Wall Street was set to open lower on Thursday as the Federal Reserve's growing optimism about the economy boosted the U.S. dollar to the detriment of equities, while FedEx shares fell as it forecast lower profit.
Stock index futures added slightly to losses after data showed an unexpected increase in weekly claims for unemployment insurance.
(The jobs data) is probably a non-event, even though the revised number went up. The dollar going up will be more important for the markets today, said Wayne Kaufman, chief market analyst at John Thomas Financial in New York.
S&P 500 futures fell 9.1 points and were below fair value, a formula that evaluates pricing by taking into account interest rates, dividends and time to expiration on the contract. Dow Jones industrial average futures lost 69 points, and Nasdaq 100 futures shed 11.75 points.
Package delivery giant FedEx Corp, a bellwether for the economy, forecast third-quarter profit below expectations, sending shares down 3.7 percent to $86.60 in premarket trading.
Citigroup Inc slid 7.8 percent to $3.18 premarket after the bank's stock offering attracted weak demand and priced much lower than expected, prompting the U.S. Treasury to delay a plan to sell $5 billion of its stock in the bank.

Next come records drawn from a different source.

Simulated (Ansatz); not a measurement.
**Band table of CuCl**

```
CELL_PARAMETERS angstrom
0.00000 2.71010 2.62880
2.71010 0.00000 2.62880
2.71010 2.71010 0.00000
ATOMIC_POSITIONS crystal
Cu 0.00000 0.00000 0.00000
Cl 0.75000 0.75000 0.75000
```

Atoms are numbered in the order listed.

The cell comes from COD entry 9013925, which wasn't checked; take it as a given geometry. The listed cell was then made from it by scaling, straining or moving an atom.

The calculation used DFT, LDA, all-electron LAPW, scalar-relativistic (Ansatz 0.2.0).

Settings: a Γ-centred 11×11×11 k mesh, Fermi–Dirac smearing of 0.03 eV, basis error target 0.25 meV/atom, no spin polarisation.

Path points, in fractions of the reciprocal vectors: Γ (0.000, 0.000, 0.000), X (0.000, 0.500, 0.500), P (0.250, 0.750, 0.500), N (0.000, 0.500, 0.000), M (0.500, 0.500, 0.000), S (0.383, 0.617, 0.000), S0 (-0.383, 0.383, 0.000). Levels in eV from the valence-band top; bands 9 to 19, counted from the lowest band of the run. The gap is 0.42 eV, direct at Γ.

The Fed voted Wednesday to keep interest rates at historic lows, but the U.S. dollar strengthened as the Fed said economic activity has continued to pick up.
The Fed also said it plans to shutter most of its emergency lending facilities on February 1, which may be tempering risk-taking as investors anticipate that easy money will soon diminish.
Growing concerns about Greece's fiscal health weighed on the euro and further lifted the greenback. The dollar index <.DXY> jumped 1 percent.